Which UK regions pay the highest salaries in accounting?

Which UK regions pay the highest salaries in accounting?

We found a 63.3% difference between the highest paid region and lowest paid region for accountancy jobs in the UK

London, the South East, and Yorkshire and the Humber boast the highest salaries among UK accountants while Wales and Northern Ireland have the lowest.

Accountancy Age put a salary survey to its audience of accountants working in industry and practice across the UK to ask them about their pay and other benefits.

While it is expected that average London salaries are the highest, the 63.3% difference between the regions with the best and worst salaries shows the gap to be quite high even taking the cost of living into account.

Average salary per UK region

How does your salary compare to the average where you work?

Find out what accountants tend to earn per region from the table below.


The Accountancy Age Salary Survey produced some unexpected results.

While London’s high average salary is not a surprise, the 63.3% difference between London and Wales, as the lowest paid region, is significant.

In fact, according to the Office for National Statistics (ONS), London households spend an average of £643.70 per week while households in Wales spend £458.70. The percentage difference is only 33.6% which means London-based accountants are getting the better deal.

ONS figures also show the North East to have the lowest average household expenditure, of £437 per week, but accountants working in the North East are earning the fourth highest average salaries in the UK.

As reflected in our report on the key trends of UK accountants’ salaries, industry accountants in London earn the most, with an average annual salary of £82,476 while practice accountants in London earn £76,482. Industry accountants actually earn higher salaries than practice accountants in every UK region.

The survey found the gender pay gap among UK accountants to be 21.5% across all regions. In London this is worse, with women earning average salaries of £63,277 and men earning £88,804, making the gender pay in London 33.6%.

Is it worth moving?

Some of these figures might make you think you should work elsewhere, but don’t be too quick to jump ship.

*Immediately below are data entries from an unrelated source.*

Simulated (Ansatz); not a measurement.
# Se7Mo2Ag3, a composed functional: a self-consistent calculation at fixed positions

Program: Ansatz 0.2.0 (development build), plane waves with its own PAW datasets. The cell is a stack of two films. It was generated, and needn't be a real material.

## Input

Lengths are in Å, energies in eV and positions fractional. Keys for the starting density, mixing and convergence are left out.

Working in another area of the country might either involve moving house or accepting a more expensive commute. The cost of living may also be more if the salaries are generally higher.

For example, the raw stats suggest that an accountant currently working in the South East should consider getting a new job in London, with a £13,112 difference in the average annual salary between the areas.

However, what would the new expenses amount to?

If the accountant currently lives and works in Oxford, for example, and decides to switch to a role in London they are looking at an annual commute cost of £5,932 according to National Rail’s season ticket calculator. On top of this, the accountant would need to consider other factors like the length of time they spend be commuting to their new job and whether the upheaval is worth it.

What company will you work for?

Accountants are needed all over the country; not being based in London doesn’t mean you can’t enjoy a successful accounting career.

Whether you choose to work in industry for the finance team of a company, work your way up in an accounting firm, or even set up your own business, you can be based in many places around the UK. While location clearly has an impact on salary, it is definitely not the only decision when choosing where to work.

Plus, many of the London accounting firms including the Big Four EY, KPMG, Deloitte, and PwC also have a strong prominence in other industrial hubs as you can see from these lists of accounting firms in Manchester and accounting firms in Birmingham.

Other factors to consider

While money is important, deciding where to live and work is never as easy as choosing the region with the highest salary.

For instance, most people would rather earn a lower salary than have a horrendous commute to and from work every day.

If commuting isn’t an option, and you would need to move house to work in the new location, this isn’t a simple decision to make, and certainly doesn’t depend solely on salary.

Your own individual experiences and preferences are also important. The salaries in the table are simply an average, and may not be reflective of how well you are doing or have the potential to do with your current company. Perhaps you absolutely love your job now, and wouldn’t change it for anything, whether more money is involved or not.